At the same time the hard news about public services is not good. The Public Accounts Committee report in June on ‘the financial sustainability of local authorities‘ warned that cuts to local government spending could undermine councils. It thought some local authorities will not be able to balance their budgets. Central government cuts to local authorities will have amounted to over a quarter in real terms (£7.6bn) between 2011 and 2015. The Spending Review did not improve things – another 10% cut to local government.
The Conservative leader of North Yorkshire County Council, John Weighell, said that “key front line services…would now be gravely affected” (Yorkshire Post July 2013). Similarly, the Conservative leader of the Local Government Association, Sir Merrick Cockell, said that Spending Review cuts will lead to the ending of services and to the existence of some Councils their current form.
So, is all this a threat or opportunity for the voluntary sector?

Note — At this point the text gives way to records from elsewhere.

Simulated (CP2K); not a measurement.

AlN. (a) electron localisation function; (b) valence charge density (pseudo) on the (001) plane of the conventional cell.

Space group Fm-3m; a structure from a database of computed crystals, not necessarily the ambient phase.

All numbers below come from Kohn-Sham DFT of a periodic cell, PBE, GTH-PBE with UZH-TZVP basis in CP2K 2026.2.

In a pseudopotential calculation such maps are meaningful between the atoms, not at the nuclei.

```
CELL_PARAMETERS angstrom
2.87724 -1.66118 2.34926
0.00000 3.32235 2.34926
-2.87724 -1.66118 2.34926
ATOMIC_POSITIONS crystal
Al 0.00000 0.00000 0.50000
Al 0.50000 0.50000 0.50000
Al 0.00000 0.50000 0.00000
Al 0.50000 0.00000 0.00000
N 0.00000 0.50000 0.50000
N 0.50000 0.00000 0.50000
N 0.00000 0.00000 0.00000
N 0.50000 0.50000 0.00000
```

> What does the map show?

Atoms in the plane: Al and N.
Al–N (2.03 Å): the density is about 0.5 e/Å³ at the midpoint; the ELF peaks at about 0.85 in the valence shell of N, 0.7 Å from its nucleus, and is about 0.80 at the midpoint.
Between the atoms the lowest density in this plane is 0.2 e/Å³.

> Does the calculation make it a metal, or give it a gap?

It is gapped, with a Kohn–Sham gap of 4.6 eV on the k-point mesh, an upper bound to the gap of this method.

I particularly like the ideas in the LGA’s publication ‘A glass half full‘ which says that we need an asset based model for improving services and well being. This approach “values the capacity, skill, knowledge, connections and potential in a community”. It moves from seeing problems to be fixed to understanding citizens as co-producers or assets. In similar territory, the recent LGiU report ‘Connected Localism‘ has essays about better public services and more powerful communities. In one of these “Connecting communities: neighbourhood empowerment”, it isonly in the closing section that there is a mention of working in partnership with the VCS.
I am really encouraged by the new approaches being discussed-they start to embody principles of community development and empowerment that have been missing. But ‘co-this’ and ‘co-that’ assume that there are two parties to be joined together. However, community assets (networks, volunteers, connections) are not like ready meals: you can’t just take them off the shelf when you need them. They need creating, nurturing and supporting. Indeed, it was the failure to recognise and acknowledge this that was one of the nails in the coffin of the Big Society.
In many of these proposals there is much talk about why co-production or community engagement are important, what they might mean but too little about how you do it.
At a time when trust in public institutions is at an all time low, when relationships and networks have been fractured or destroyed by endless re-organisations there is an urgent need to address the sort of cultural and organisational changes that might begin to shape new (or rather newly discovered) ways to work with people and communities.
Things like improving the gender balance at the top of local and central government…and many of the bigger charities.
The voluntary and community sector, at its best, can help here because we are trusted and we have long experience of involving people and helping them to have a voice in organised ways. We are the connectors linking public bodies with the public and making co-production a reality.
Cultural change will affect us too. The changes outlined here have a strong local flavour, whatever the reality. But some of the larger charities seem to have lost their local connections and understanding. They could be powerful advocates for involvement and shaping services to meet needs, though this requires knowing what’s happening on the ground and what communities want.
I wonder about the local voluntary sector’s previous assumptions, for example, about staffing. Will there be many fewer contracts and, for most voluntary and community organisations, much more collaborative action with the local authority or health body on the basis of a shared and a jointly developed understanding of a community’s needs and resources? Perhaps local authorities will share some assets, provide small grants, and voluntary and community organisations add volunteers and some charitable resources?
Austerity will force this sort of re-think and maybe better practice should demand it.